Although having a population of less than 1,500, Hay, which is situated on the border with England, is internationally known both as a book centre and as the venue for a major literary festival. There are approximately thirty sizeable bookshops in the town, some specialising whilst others stock more general titles, with a focus on secondhand and antiquarian.
In addition, the Hay Antiques Market is home to over 20 dealers offering an eclectic mix of antiques and collectables, including classical and farmhouse furniture, clocks, vintage clothing and textiles, all manner of china and ceramics, railway memorabilia, coins, jewellery and paintings; a shop selling a large range of teddy bears and jig-saw puzzles is another feature of the town.
From Thursday 22 May until Sunday 1 June 2014, in the region of 85,000 people will come from all over the UK, Europe, the USA and the rest of the world to join a carnival celebration of ideas and stories at the Hay Festival. The programme of some five hundred events takes place in a tented festival village with writers, politicians, poets, scientists, comedians, philosophers and musicians; Bill Clinton dubbed it 'the Woodstock of the mind'. Hay-on-Wye has two Norman castles within a short distance of each other; lying close to St Mary's Church on the western edge of the town is a small but well-preserved motte.
The main fortress within Hay was situated on the great site commanding the town and river under the current ruins of the castle and mansion. The keep of the current structure is approximately 30ft square and was once four storeys high; the corners of the tower have been much rebuilt and the entire south-east corner of the tower has been replaced. In the C12th century the curtain wall was added to the rampart around the site; this gateway is one of the finest carved castle gateways in Wales and the two gates, although of different ages, would appear to be very old. In the 1660s a new mansion was built on the north side of the castle and, like so many other properties in the town, it is now used as a second-hand book shop.
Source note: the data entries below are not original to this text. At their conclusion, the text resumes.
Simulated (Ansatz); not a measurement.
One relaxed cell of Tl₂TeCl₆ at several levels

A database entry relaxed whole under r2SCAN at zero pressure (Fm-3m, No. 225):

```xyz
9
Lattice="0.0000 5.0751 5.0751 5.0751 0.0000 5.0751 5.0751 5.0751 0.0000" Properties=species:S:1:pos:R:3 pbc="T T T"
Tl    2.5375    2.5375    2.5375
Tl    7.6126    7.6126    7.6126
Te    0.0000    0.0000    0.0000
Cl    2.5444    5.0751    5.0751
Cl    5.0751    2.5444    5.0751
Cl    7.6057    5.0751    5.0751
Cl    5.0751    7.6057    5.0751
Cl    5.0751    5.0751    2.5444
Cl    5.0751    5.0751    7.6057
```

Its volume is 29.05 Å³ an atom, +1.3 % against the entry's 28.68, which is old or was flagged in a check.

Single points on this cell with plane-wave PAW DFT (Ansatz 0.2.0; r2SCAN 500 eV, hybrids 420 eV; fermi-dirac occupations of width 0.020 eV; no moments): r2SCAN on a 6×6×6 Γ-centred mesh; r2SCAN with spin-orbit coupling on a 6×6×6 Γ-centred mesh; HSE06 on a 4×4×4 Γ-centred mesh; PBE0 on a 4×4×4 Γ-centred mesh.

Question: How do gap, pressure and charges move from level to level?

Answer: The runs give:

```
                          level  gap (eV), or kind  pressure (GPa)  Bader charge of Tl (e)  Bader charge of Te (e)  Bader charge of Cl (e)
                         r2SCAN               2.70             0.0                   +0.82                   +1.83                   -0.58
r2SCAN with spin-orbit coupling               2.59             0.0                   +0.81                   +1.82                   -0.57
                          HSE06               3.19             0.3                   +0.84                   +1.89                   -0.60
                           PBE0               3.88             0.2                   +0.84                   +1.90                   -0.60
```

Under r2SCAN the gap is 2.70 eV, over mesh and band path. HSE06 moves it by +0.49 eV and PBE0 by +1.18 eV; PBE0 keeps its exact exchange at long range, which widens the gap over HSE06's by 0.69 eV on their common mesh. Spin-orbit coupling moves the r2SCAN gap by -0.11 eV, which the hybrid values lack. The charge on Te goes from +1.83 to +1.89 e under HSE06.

Offa's Dyke Path follows the route of the ancient Anglo-Welsh border defence earthwork built by Offa, King of Mercia, between 757 and 796 AD from the Severn Estuary to the North Wales Coast; it runs along the ridge of the Black Mountains and passes through Hay-on-Wye. The Wye Valley Walk extends from Chepstow, crosses the Offa's Dyke Path at Hay and continues to Rhayader.
The Kilvert Gallery is housed in the former home of the Victorian diarist Reverend Francis Kilvert in the village of Clyro, near Hay-on-Wye. It is well known for its enthusiastic representation of highly original and occasionally provocative work by both established artists and young contemporaries. The gallery houses a constantly changing selection of paintings, sculpture, ceramics, jewellery, furniture, papier-mache and more unusual three-dimensional work.
Situated south-west of Hay, near the village of Glasbury, Maesyronnen Chapel is a Grade I listed building, one of the earliest Nonconformist chapels to be built in Wales (at the end of the C17th), and the only one existing from that time to be largely unchanged and still in use as a chapel.